Statement with symbols

Suppose H is a subgroup of a group G, and there exists an abelian group V, and a homomorphism \alpha:G \to \operatorname{Aut}(V) such that H equals the kernel of \alpha and V is a characteristic subgroup of the semidirect product V \rtimes G.

Then, there exists a group K with a surjective homomorphism \rho:K \to G such that both the kernel of \rho and \rho^{-1}(H) are characteristic subgroups of K.

Facts used

  1. Characteristicity is centralizer-closed
  2. Quotient group acts on abelian normal subgroup

Proof

Given: H \le G, an abelian group V, a homomorphism \alpha:G \to \operatorname{Aut}(V) with kernel H. V is characteristic in V \rtimes G.

To prove: There exists a group K with a surjective homomorphism \rho:K \to G such that both the kernel of \rho and \rho^{-1}(H) are characteristic subgroups of K.

Proof: Let K = V \rtimes G and \rho:K \to G be the quotient map.
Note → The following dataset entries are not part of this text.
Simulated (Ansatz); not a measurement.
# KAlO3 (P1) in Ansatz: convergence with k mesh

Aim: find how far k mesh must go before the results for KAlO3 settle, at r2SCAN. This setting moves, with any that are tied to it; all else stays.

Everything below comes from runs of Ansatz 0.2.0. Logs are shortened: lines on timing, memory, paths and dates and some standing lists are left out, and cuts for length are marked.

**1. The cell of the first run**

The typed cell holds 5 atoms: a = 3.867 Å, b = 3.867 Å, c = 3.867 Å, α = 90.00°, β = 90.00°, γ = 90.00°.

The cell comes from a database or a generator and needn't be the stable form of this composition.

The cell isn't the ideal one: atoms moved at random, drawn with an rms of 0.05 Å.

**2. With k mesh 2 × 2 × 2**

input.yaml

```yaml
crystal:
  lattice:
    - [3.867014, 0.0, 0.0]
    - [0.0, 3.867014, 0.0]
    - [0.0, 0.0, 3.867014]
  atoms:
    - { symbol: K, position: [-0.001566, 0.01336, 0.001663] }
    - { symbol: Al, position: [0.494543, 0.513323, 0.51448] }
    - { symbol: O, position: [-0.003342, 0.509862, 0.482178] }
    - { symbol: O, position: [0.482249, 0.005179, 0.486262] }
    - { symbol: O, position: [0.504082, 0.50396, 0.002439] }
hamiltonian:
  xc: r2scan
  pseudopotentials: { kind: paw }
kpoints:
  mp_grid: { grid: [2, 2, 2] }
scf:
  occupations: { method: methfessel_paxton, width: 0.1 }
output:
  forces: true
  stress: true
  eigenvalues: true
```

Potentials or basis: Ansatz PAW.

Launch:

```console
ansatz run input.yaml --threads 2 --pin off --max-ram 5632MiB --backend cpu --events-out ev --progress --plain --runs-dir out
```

  1. By assumption, V, the kernel of \rho is characteristic in K.
  2. C_K(V) is characteristic in K: This follows from fact (1).
  3. C_K(V) = V \times H = \rho^{-1}(H): Since V is abelian, the quotient K/V acts on V by conjugation (fact (2)). In other words, any two elements in the same coset of V act the same way on V by conjugation. Thus, a coset of V centralizes V if and only if the element of G in the coset centralizes V, which happens if and only if the element is in H. Thus, C_K(V) = V \rtimes H = V \times H (because the action is trivial) and is equal to \rho^{-1}(H).

By step (1), the kernel of \rho is characteristic in K. Combining steps (2) and (3) yields that \rho^{-1}(H) is also characteristic in K, completing the proof.